I really don't want to get involved in this hot mess of an argument, but it looks like I've been dragged in so I'll clarify my position. I'll start by saying I'm far from the smartest person on this forum. :)
I agree with @Account Closed and @Jacob Sampson on this one, but can see where @Account Closed is coming from. Before everyone kills me, let me explain.
Capitalization Rate = NOI/Value (or Purchase Price), everyone on here agrees on that. So @Ethan Bruland is correct when he reasons that increasing NOI will increase the Capitalization Rate for this property. It is the calculation of Capitalization Rate for that particular property, independent of the prevailing capitalization rates in the area. There is definitely a distinction between the two, as @Account Closed and @Jacob Sampson pointed out. I agree with the information in their posts.
However, I'll try to find a middle ground and give @Account Closed the benefit of the doubt. He seems to be coming from a practical place. It seems to me he thinks that the only metric that is worthwhile - once you already own the building, that is - is the prevailing capitalization rate in the community rather than on the individual property. There is some merit to that. Having the "Cap Rate" of a building you own go up doesn't mean that much to me, it's the Value that makes the difference. One can "work backwards" to get a reasonable value for a property by using the prevailing Capitalization Rate for an area. (However, as noted above, there is definitely a distinction between the Capitalization Rate of a property and the prevailing Capitalization Rate for a geographical region.)
Correct me if I'm wrong, but I feel like that may be what @Account Closed was trying to express? If not, you're on your own. :)
At any rate, I look at it like this:
If Capitalization Rate = Net Operating Income/ Value, it follows that:
Value = Net Operating Income/ Capitalization Rate
@Ethan Bruland, if you know that investors in your area will generally deploy capital (invest money) at a 7% Capitalization Rate, for example, you're $19,000.00 NOI would make the theoretical Value $271,428.57. If you increase the NOI to $20,000.00, you would increase the theoretical Value to $285,714.29. Etc. I would tend to think about it in those terms rather than increasing the Capitalization Rate of a building that I own. It makes more sense to me to think of it in terms of overall Value of the property. I hope that makes sense.
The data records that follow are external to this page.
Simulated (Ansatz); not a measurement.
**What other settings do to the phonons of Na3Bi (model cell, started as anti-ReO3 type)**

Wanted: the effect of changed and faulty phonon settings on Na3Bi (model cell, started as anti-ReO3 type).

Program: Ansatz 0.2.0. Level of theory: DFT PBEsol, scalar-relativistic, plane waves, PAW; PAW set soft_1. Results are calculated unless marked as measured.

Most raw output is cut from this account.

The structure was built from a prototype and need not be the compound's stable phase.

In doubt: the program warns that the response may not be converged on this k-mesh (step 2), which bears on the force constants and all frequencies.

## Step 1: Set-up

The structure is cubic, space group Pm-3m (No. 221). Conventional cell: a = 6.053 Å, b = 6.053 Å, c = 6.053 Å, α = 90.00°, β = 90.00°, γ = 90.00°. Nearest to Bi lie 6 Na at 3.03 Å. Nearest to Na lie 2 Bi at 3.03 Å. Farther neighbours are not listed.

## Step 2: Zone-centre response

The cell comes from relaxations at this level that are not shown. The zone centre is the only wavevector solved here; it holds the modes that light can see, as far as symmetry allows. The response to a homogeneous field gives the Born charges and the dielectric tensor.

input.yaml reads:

You can look through similar recently-sold properties and calculate the prevailing Capitalization Rates in your area to get an idea for what to plug in as your anticipated Capitalization Rate for the purposes of the formula above. Investors in your area may also know off the top of their heads what the general rates are, but I would err toward calculating myself. It will also help you to assess whether or not the building you are thinking of buying is valued appropriately. What you are looking for is essentially an average of the Cap Rates, trying to eliminate any obvious outliers. Good luck!